“Simple” forecasting methods are still better

statistical versus machine learning

In 1979, the Greek academic Spyros Makridakis published an article in the Journal of the Royal Statistical Society. The article showed that showed simple (traditional statistical) methods of forecasting outperformed more complex methods. At the time, the increase in readily accessible computing power had allowed newer, computational, and apparently more accurate methods of forecasting to proliferate in business and academia. Makridakis, who was by this stage a Professor at Insead, was sceptical about the true value of these more complex forecasting methods, which prompted him to embark on the extensive empirical study behind the article.

The results of Makridakis’s study were widely criticised at the time, primarily due to the belief that complexity and greater computing power must produce more accurate results. The subsequent disagreement led to the creation of the “M” series of forecasting competitions which set out to find the most accurate forecasting methods for different types of predictions. There has been a total of four “M-Competitions” since 1982 with the most recent concluding in May of this year. The winner of this competition will be announced in October.

Fast forward 40 years and a similar debate has been sparked by a paper released by the same author. In his latest study, which was released in March of this year, Makridakis and his colleagues compared the effectiveness of eight Machine Learning (“ML”) methods versus eight simpler statistical methods, used for time series forecasting.

The most recent study was prompted by the increasing popularity of ML methods in forecasting, despite the lack of sufficient evidence of their superiority over traditional, statistical methods. For this reason, the authors set out to test whether their original assertion, that simple forecasting methods are more accurate than complex computational ones, was still true.

Key Terms

In broad terms, the authors sought to measure forecast performance against two metrics, accuracy and computational requirements. To help define these metrics, the authors use a number of key terms that outline how these measurements were made.

  • Computational Complexity – The time needed to train a given ML using historic data.
  • Model Fitting – A measure of how well a model “fits” historic data.
  • Measures of Accuracy – Two measures of forecasting performance are used in the study:
    • symmetric Mean Absolute Percentage Error (sMAPE)
    • Mean Absolute Scaled Error (MASE)
  • Data Preprocessing – The work that needs to be done on a data set before it can be used for ML modelling purposes.

Key Findings

The paper itself stretches to over 20 pages with a detailed breakdown and comparison of the accuracy of the different forecasting methods analysed.  Some of the key findings of the study conclude:

1. Simple is Still Better

The research contained in this study showed that the simpler statistical forecasting methods “dominated” ML methods across both accuracy measures used for all forecasting horizons examined. The simplest method of statistical forecasting was the naïve method, which is essentially a rollover of historical data. The naïve method performed better than all but three of the ML methods for a one-step ahead forecast, using both measures of accuracy, with far less Computational Complexity.
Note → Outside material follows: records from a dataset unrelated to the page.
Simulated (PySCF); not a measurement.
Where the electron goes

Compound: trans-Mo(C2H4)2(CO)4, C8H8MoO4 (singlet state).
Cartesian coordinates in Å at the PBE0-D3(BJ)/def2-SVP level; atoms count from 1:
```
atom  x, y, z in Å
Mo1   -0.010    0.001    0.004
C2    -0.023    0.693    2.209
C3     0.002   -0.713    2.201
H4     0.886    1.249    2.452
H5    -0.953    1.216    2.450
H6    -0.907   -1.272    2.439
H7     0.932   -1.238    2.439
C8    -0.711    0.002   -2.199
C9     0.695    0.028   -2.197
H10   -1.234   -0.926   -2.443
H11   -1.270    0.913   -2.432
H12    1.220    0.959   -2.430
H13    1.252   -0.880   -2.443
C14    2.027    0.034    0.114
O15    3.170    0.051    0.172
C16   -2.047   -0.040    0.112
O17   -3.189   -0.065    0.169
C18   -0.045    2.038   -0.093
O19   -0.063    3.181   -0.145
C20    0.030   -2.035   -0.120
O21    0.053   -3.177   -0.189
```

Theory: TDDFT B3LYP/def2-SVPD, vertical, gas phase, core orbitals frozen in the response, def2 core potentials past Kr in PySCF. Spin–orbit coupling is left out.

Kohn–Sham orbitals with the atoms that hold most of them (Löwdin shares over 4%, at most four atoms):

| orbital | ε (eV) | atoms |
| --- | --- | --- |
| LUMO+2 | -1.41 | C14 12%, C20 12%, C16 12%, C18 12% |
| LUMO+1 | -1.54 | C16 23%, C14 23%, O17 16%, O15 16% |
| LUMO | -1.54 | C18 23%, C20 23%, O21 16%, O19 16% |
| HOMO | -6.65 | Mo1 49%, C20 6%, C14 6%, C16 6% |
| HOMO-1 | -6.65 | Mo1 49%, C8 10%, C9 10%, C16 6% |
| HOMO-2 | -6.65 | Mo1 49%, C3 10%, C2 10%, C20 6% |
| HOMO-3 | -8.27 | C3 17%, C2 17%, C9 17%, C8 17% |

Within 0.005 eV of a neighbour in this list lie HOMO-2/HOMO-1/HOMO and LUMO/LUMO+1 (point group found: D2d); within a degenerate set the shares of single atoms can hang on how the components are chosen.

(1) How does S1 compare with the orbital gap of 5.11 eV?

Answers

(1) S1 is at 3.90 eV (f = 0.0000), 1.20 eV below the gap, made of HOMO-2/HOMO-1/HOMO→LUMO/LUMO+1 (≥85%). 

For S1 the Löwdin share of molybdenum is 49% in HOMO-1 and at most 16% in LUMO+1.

2. Computational Complexity

The authors highlight the excessive computational complexity of some of the ML methods as being be a barrier to their practical application. For these methods to be used in business and other fields, “their computational requirements must be reduced considerably.” The report suggests deseasonalizing data, using simpler models and limiting the number of training iterations as ways to reduce computational complexity.

3. The Best Fitting Models Don’t Produce Best Forecasts

ML forecasting techniques typically “fit” a line or a model to historical data and use this to extrapolate into the future. One measure of the effectiveness of an ML technique is how closely it can fit this model to historical data. This study shows that methods or models that best fit a data set did not necessarily result in more accurate forecasts.

4. Need to Crack Open the Black Box

One of the key suggestions in this paper is that for ML forecasting methods to be become useful in practical business applications, the way they work and how they produce results needs to be clearer to users. The researchers stated that “obtaining numbers from a black box is not acceptable to practitioners who need to know how forecasts arise and how they can be influenced or adjusted to arrive at workable predictions.”

5. Automate Preprocessing Tasks

The preprocessing of historical data is time consuming and requires decisions by the user that add to the complexity of the overall forecasting process. The automation of these preprocessing tasks is seen as key to ML forecasting techniques becoming useful to users, on a day-to-day basis.

Working towards Specialised Algorithms

While the paper shines a light on the shortcomings of ML forecasting methods, Makridakis and his colleagues do highlight the “great potential of ML for forecasting applications.” The conclusion of this paper reiterates this point and mentions that “specialised algorithms”, unique to forecasting, may be required to justify ML as a viable forecasting technique. For now, however, the most effective methods of time series forecasting are the simple, statistical ones.

Using the Latest Technologies

In CashAnalytics we believe, as is alluded to in the paper, that forecasting is like no other business discipline or task. Unlike many other business processes, the end result is measured in degrees of accuracy (and other factors), rather than a binary right or wrong.

As a technology company, and as dedicated liquidity forecasting specialists, it is our duty to be at the cutting edge to ensure our clients benefit from the best that technology has to offer. This means thoroughly testing the application of new technologies, and measuring their advantages and disadvantages. Like Makridakis, we believe that empirical analysis is the best measure of effectiveness.